I love you as big as the sky.
Countless Sunday afternoons were spent that way, laying on the trampoline staring up into the sky. As the heat of the sun reflected beneath and around us we laid in the quiet after we tired out from bouncing. There in the quiet we gazed up into the sky as planes flew by and the birds around us sang their songs. Sure there were noises of the highway and neighbors but everything just felt so still. Me and my Dad together on a Sunday afternoon with nothing better to do than staring up into the sky talking about what we saw. The slowness. The stillness. The sweetness.
I don’t find myself having or making the time to simply stare up into the sky all too often anymore. My Sunday afternoons now are filled with homework and meetings and events if not chores or travel. But there’s a rawness in the slowing. Stopping to feel the sweetness and stillness he is no longer with me in. Holding the lack of his presence that slowed me down and told me I was safe and enough. Looking into the eyes that formed my story.
And I struggled at first balancing whether to peak ahead in the chapters of my pages of grief or whether to look back on the memories. Most days I couldn’t control where my mind would take me but some it just meant sitting it whatever was the least painful. Each turn of each page hurt so much holding the stories of who he was and all he meant, but knowing the new pages of new life he would never see. I still hear country songs and measure their place in time, thinking whether or not my Daddy heard this song. No matter where I go in my story, I end up telling his and to be honest I just miss the slow and the still as he would read me to sleep with his slow talking voice ending the day with, “I love you princess girl.”

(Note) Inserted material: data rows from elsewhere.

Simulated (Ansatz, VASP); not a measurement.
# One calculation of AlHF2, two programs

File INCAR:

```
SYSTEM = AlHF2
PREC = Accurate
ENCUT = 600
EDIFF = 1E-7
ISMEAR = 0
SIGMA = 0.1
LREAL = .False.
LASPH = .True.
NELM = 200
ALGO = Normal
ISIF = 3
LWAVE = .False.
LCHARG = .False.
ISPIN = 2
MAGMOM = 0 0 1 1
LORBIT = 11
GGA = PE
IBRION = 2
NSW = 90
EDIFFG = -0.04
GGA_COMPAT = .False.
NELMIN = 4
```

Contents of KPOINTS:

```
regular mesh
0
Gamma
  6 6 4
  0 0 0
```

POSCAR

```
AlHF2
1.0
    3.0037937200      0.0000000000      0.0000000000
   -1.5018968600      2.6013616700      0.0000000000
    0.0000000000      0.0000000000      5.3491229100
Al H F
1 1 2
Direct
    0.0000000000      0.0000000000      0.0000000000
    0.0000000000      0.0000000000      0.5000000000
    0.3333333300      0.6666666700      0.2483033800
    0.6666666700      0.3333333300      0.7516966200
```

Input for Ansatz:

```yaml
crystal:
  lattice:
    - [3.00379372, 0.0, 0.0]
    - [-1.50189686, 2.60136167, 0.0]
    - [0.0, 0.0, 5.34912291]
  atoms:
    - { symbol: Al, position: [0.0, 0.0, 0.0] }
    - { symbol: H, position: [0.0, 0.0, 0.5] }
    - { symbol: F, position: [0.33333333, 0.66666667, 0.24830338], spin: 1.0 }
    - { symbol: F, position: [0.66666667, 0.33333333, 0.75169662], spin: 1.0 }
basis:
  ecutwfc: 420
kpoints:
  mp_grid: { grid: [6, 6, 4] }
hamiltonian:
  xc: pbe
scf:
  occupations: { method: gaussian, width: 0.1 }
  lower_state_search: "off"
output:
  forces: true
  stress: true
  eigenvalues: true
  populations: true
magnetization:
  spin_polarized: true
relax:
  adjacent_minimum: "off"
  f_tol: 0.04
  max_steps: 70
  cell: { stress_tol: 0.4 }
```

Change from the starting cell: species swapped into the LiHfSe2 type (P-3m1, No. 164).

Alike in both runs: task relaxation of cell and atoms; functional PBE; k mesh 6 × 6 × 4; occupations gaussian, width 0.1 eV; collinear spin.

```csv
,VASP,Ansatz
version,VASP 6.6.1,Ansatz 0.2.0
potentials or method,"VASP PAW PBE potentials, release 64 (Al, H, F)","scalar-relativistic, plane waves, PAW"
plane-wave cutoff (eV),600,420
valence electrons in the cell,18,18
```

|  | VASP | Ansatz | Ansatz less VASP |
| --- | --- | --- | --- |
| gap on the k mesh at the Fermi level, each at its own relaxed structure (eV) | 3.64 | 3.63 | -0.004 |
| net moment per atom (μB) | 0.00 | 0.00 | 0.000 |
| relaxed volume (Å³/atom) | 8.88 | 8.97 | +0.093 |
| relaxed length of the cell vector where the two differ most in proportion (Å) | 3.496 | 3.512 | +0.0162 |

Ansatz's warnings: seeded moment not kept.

This is the last Sunday he would have spent before turning 58. We would have gone to lunch and planned up his “birth week” probably with a movie and a fun meal on the agenda if not skeet shooting or scuba diving. But no matter the celebration he would or wouldn’t receive it wouldn’t hold a candle to what he truly valued, just being present with the people he loved.
I’m learning to embrace the safety of being. Just being present as the time passes and planes fly by as we look into the sky and not talk about who we are or what we have done, but simply what we see.
What I see is a world that is in no way the same without you. But a world where you love is still as big as the sky.